Chinese food’s popularity worldwide is at an all-time high. Even so, a lot of people probably can’t name a Chinese dish. We’re about to hook you up, so that when you sit down for a traditional dinner with your friend’s family, you won’t be asking for the orange chicken. Here’s your intro course in 11 “real” Chinese foods to know, out of approximately one hundred thousand.
Let’s kick things off with the humble jian bing. Fondly referred to as a “Chinese breakfast burrito” by confused foreigners everywhere (or is it a Chinese galette?), the jian bing and its bing (variously translated as “cake,” “pancake,” and “round flat cake”) family variations can be found on sizzling street skillets in every city in China. (And New York.) The classic jian bing consists of a fried, crepe-like pastry wrapping, a fried egg, sauces, cilantro or other herbs, and a crispy baocui (crispy fried) cracker. One of these bad boys will generally run you about 4 RMB (less than a dollar), plus some extra if you want to add chicken or other meat.
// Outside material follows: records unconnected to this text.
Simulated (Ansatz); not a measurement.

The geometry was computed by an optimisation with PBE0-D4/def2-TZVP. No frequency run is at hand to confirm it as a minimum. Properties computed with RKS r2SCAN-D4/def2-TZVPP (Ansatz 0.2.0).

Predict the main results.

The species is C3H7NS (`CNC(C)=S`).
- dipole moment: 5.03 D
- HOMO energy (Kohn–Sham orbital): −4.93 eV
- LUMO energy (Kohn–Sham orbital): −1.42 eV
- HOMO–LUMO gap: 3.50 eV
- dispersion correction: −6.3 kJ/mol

Hongshao means red-braised, and generally refers to meat specially cooked with soy sauce. Niurou is “beef,” and mian is noodle, so hongshao niu rou mian is red-braised beef noodle soup, and it’s delicious. Served at Chinese Muslim specialty restaurants that steer clear of the normal Chinese affinity for pork, it also gives us the opportunity to introduce lamian – hand-pulled noodles. In America, a lot of us view the process of pulling noodles by hand from a lump of dough as a carefully learned skill and a byproduct of intensive culinary study. Meanwhile, in China, these guys are out in every tiny street shop or cafeteria, pulling noodles and smoking a cigarette like it’s nobody’s business:
The hand-pulling gives the noodles a special kind of “bouncy” texture, and when they join forces with the red-braised beef, broth, and herbs/spices in a bowl of hongshao niurou mian, it’s game over for hunger (and hangovers).
A worldwide favorite and specialty of Shanghai, and with good reason. It’s no surprise everyone from Anthony Bourdain to Andrew Zimmern is raving about xiaolongbao soup dumplings, the perfectly steamed, twisted pockets of soupy, meaty goodness. You might even have seen Time Out London get eviscerated on social media for their sloppy handling of the dumplings’ inner treasures. Specialty restaurants overseas do their best with $8.25 imitations (we’re looking at you, Joe’s Shanghai of NYC), but they’ll never match the mastery you’ll experience at any given corner restaurant in Shanghai, where they cost the equivalent of $1.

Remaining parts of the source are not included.